Skip to content

Gymnasium Integration

The framework can wrap Gymnasium RL environments as experience streams for prediction learning.

Optional Dependency

This requires the gymnasium extra: pip install alberta-framework[gymnasium]

Overview

Gymnasium environments become prediction problems by predicting:

  • Rewards: Predict immediate reward from (state, action)
  • Next states: Predict next observation from (state, action)
  • Values: Predict cumulative return (TD learning)

Basic Usage

from alberta_framework import LinearLearner, IDBD, run_learning_loop
from alberta_framework.streams.gymnasium import (
    make_gymnasium_stream,
    PredictionMode,
)

# Create a reward prediction stream
stream = make_gymnasium_stream(
    "CartPole-v1",
    mode=PredictionMode.REWARD,
    include_action_in_features=True,
    seed=42,
)

# Train a predictor
learner = LinearLearner(optimizer=IDBD())
state, metrics = run_learning_loop(
    learner=learner,
    stream=stream,
    num_steps=10000,
    key=jr.PRNGKey(0),
)

Prediction Modes

REWARD Mode

Predict the immediate reward:

  • Features: Current state (optionally with action)
  • Target: Reward received
stream = make_gymnasium_stream(
    "CartPole-v1",
    mode=PredictionMode.REWARD,
)

NEXT_STATE Mode

Predict the next observation:

  • Features: Current state and action
  • Target: Next state vector
stream = make_gymnasium_stream(
    "CartPole-v1",
    mode=PredictionMode.NEXT_STATE,
    include_action_in_features=True,  # Required for this mode
)

VALUE Mode

Predict cumulative return (for TD learning):

  • Features: Current state
  • Target: Bootstrapped value estimate
stream = make_gymnasium_stream(
    "CartPole-v1",
    mode=PredictionMode.VALUE,
    gamma=0.99,  # Discount factor
)

TD Learning with TDStream

For proper TD learning with value function bootstrap:

from alberta_framework.streams.gymnasium import TDStream
import gymnasium as gym

env = gym.make("CartPole-v1")
stream = TDStream(
    env=env,
    gamma=0.99,
    seed=42,
)

# The stream automatically computes TD targets:
# target = reward + gamma * V(next_state)

Updating the Value Function

TD learning requires updating the value estimator:

for step, timestep in enumerate(stream):
    # Make prediction
    prediction = learner.predict(state, timestep.observation)

    # Compute TD error
    error = timestep.target - prediction

    # Update learner
    result = learner.update(state, error, timestep.observation)
    state = result.new_state

    # Update stream's value function estimate
    stream.update_value_function(
        lambda obs: learner.predict(state, obs)
    )

Custom Policies

By default, streams use a random policy. Create custom policies:

from alberta_framework.streams.gymnasium import (
    make_random_policy,
    make_epsilon_greedy_policy,
)

# Random policy
random_policy = make_random_policy(env, seed=42)

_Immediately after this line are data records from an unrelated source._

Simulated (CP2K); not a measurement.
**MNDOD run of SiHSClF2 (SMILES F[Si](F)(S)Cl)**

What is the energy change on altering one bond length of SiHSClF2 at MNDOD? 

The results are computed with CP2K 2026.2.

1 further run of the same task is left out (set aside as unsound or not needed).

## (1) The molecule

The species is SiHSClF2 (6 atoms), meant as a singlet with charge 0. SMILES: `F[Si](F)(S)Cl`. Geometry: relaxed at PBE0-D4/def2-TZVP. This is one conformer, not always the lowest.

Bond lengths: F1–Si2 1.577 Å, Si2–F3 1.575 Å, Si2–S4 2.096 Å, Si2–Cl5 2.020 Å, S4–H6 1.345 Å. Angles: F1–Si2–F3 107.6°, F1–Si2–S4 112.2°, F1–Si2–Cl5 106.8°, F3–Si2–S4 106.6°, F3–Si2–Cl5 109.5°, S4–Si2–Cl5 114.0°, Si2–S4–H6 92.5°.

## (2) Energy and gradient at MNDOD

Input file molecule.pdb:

# Epsilon-greedy wrapping another policy
def my_policy(obs):
    return my_action_selection(obs)

eps_policy = make_epsilon_greedy_policy(
    base_policy=my_policy,
    env=env,
    epsilon=0.1,
    seed=42,
)

# Use with stream
stream = make_gymnasium_stream(
    "CartPole-v1",
    policy=eps_policy,
)

Episode Handling

Streams automatically handle episode boundaries:

  • Reset environment when episode ends
  • Continue generating experience seamlessly
  • Track episode count via stream.episode_count
stream = make_gymnasium_stream("CartPole-v1")

for i, timestep in enumerate(stream):
    if i >= 10000:
        break

print(f"Completed {stream.episode_count} episodes")
print(f"Total steps: {stream.step_count}")

Feature Construction

The stream flattens observations and actions into feature vectors:

# CartPole-v1: 4-dim state
# With action (discrete 2): 4 + 2 = 6-dim features (one-hot action)

stream = make_gymnasium_stream(
    "CartPole-v1",
    include_action_in_features=True,
)
print(f"Feature dimension: {stream.feature_dim}")  # 6

Supported Environments

The framework supports:

  • Box observation spaces: Continuous state vectors
  • Discrete action spaces: One-hot encoded into features

Environments with complex observation spaces (Dict, Tuple) are flattened automatically.